7-40 Challenge | Round 5 Day 5
An AI tool will do almost anything you ask it to. For a while I treated that as the whole point — like the win was the capability. Look how much I can produce now. Look how fast.
But something strange happens when capacity stops being the bottleneck. It exposes the question that was hiding underneath it, and the question turns out to be harder: not can I do this, but is this worth doing at all.
For most of history, “I don’t have the time, the skill, the resources” was a real answer. It was also a hiding place. You could want to do something and be honestly, legitimately unable — and the wanting never had to be tested. AI takes that excuse away. When the tool can draft and edit and organize and produce, when the capacity is just there for the asking, the only thing left standing between you and the work is whether you actually have something you’re trying to do.
That’s where I think a lot of people are going to get stuck. Not because they can’t run the tool. Because they never worked out what they’d point it at. Hand someone all that capacity and no direction, and it becomes an expensive toy — something to kill an afternoon with, to research nothing in particular, to make a little noise.

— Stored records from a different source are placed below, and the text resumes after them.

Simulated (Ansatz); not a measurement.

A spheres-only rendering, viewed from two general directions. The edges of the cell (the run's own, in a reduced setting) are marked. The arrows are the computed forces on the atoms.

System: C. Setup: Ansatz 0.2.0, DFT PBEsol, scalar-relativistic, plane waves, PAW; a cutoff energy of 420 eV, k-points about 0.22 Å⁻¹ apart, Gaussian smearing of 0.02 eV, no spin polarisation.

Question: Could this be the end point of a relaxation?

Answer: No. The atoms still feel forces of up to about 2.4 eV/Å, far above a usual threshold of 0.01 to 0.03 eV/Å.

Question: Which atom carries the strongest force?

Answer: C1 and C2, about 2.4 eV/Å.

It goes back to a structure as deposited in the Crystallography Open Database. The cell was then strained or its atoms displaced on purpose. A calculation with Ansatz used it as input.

I know what I’m for. I’m here to honor God with what I do, to love and take care of my family, to do work that’s worth something, and to leave the people around me better than I found them. That isn’t a slogan I keep on a shelf. It’s the thing that tells the tool where to aim.
The capability will never hand you that. It was never supposed to. It only amplifies what’s already there — and if nothing’s there, it amplifies the nothing.